Scots, kingdom of
Alba had originally been the Gaelic word for Britain. It is hard to believe, however, that this term for the new kingship was adopted c.900 because of any claim to rule all Britain. The territory which the first kings of Scots held firmly in their grasp was probably little larger than an 11th-cent. English earldom. Until as late as the early 13th cent. Alba, ‘Scotland’ (or Albania/Scotia in Latin), was used to refer to the area east of the Grampian mountains stretching north from the river Forth to (approximately) the border with Moray. In the 13th cent. ‘Scotland’ came to be used regularly by Scots themselves to refer to the whole of what is now mainland Scotland.
The survival of this new kingdom can be attributed largely to the long reign of Constantine II. He succeeded his cousin Donald II, the first recorded ‘king of Scotland (Alba)’, in 900, and reigned for at least four decades. The emergence of ‘Scotland’ in this period can, therefore, be compared with other new countries of a similar size, such as Flanders and Normandy, which rose out of the ashes of Scandinavian devastation.

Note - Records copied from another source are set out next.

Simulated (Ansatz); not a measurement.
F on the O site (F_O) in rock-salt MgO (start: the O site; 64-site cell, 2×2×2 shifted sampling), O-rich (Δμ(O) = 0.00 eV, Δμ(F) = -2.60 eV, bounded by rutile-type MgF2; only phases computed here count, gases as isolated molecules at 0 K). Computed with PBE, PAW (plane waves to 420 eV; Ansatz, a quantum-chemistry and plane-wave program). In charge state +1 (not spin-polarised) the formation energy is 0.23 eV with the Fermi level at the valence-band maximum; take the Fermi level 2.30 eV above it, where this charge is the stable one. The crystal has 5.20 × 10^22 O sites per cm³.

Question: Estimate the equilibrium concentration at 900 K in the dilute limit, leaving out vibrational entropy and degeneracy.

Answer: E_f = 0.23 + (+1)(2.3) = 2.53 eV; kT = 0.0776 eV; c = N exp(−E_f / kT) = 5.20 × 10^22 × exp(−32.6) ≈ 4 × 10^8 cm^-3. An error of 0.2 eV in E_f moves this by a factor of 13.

Constantine II's reign was also crucial to the kingdom's survival because he halted the Scandinavian tide of destruction. In 904 a Danish army led by the sons of Ivarr was defeated in battle in Strathearn (southern Perthshire). The kingdom was not attacked again by Vikings for more than 50 years. Constantine's success at keeping the Danes at bay was, however, achieved principally by a policy of rapprochement. His daughter married the Danish king of Dublin, while Constantine himself may have had a Danish wife: his son Indulf bore a Scandinavian name. The culmination of this new relationship with the Danes was a grand alliance of Scots, Danes, and Britons of Strathclyde against Athelstan, king of England. In 937 a campaign was launched backing Olaf Guthfrithsson's claim to be king of York, but the army of the allies was destroyed at Brunanburh. The threat of Scandinavian aggression returned briefly during the reign of Constantine's son Indulf (954–62), killed defending the kingdom from a Norwegian raid. This was the last occasion, however, when a king of Scots lost his life during a Scandinavian incursion. The possibility of raids from the north remained, but they no longer threatened to overwhelm the kingdom.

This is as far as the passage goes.